Thomas Reeves is to be commended for the manner in which he tells the truth, the whole truth, about Sheen without defacing the Bishop's many good works and his positive influence upon a wide and diverse American public. Sheen's life was indeed a message "written with crooked lines" and one is reminded of Christ's words to the penitent woman, "her sins, many as they are, will be forgiven because of her great love." Though haunted by the pride and ambition that would seem to stalk nearly all television evangelists who followed, in the final analysis Sheen did love his God, though he himself ran a close second.

Born in 1895 on a farm in rural Illinois, the youthful Peter John Sheen was devout, smart, and disdainful of manual labor and farming. He was hardly the first country boy to see the cloth as a step up from shoveling manure. We forget that he was originally a priest of the Peoria, Illinois, diocese, possibly because of his distinguished academic record at the Louvain.

There is an air of mystery about Sheen's academic status, though. Desperate to escape a life in Peoria, Sheen joined the philosophy faculty of Catholic University in 1926 but never became "one of the boys" of the staff. In fact, tenure was denied him for some years, in part because the young priest was away from the campus three days a week for his growing number of speaking engagements. [In 1928 he hired a clipping service to track his press notices.] Catholic University itself was in academic, political, and organizational disarray. The school was frankly under-funded and underachieving. Perhaps to ease himself out of the philosophy department and into theology, Sheen invented for himself a second doctorate, an S.T.D. that suddenly appeared after his name in 1928 and which remained on his letterhead as late as 1966. Reeves speculates that Sheen got away with this massive deception precisely because it was so audacious and no one would have expected it of him.
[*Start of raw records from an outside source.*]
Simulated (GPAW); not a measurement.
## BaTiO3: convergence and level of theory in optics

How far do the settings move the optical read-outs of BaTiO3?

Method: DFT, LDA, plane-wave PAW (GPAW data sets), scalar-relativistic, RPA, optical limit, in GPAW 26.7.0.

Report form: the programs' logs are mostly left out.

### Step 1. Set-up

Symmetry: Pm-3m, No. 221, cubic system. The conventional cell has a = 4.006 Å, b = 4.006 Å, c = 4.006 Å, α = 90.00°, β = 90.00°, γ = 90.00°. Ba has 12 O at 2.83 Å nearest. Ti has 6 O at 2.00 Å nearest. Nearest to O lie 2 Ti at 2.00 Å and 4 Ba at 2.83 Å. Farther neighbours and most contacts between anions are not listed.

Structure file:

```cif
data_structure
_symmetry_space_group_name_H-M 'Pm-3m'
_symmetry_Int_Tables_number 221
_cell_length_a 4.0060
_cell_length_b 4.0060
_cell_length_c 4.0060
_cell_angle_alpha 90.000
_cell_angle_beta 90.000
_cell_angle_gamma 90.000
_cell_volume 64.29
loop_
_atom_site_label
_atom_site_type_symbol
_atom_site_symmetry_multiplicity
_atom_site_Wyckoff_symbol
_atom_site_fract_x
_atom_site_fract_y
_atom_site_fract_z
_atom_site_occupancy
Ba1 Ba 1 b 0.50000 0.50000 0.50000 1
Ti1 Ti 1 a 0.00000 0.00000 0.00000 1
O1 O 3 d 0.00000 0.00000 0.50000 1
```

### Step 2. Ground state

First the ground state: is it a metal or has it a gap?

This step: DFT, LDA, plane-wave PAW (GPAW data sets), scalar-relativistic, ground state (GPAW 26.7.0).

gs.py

Reeves wonders if Sheen is under-appreciated today as a scholastic. Although brilliant and prolific, Sheen was not original, and added nothing of substance to twentieth century philosophy. Sheen's strength was apologetics: the presentation of Catholic faith and devotion in simple, straightforward, and yet cosmopolitan ways. For about forty years, from 1928 through 1966, Sheen was arguably the best preacher in the United States, dividing his time between public appearances, radio and television, prodigious devotional writing, and fundraising for the Society of the Propagation of the Faith [and, surprisingly, acting as an "observer" of sorts for J. Edgar Hoover, who admired his fierce anti-communism.] His work for the Society earned him the title bishop, appointed auxiliary to Cardinal Francis Spellman of New York in 1951. Reeves finds that Sheen was a holy priest who made a daily holy hour before the Blessed Sacrament and spent hours personally instructing converts, including numerous celebrities of the entertainment and publishing industries.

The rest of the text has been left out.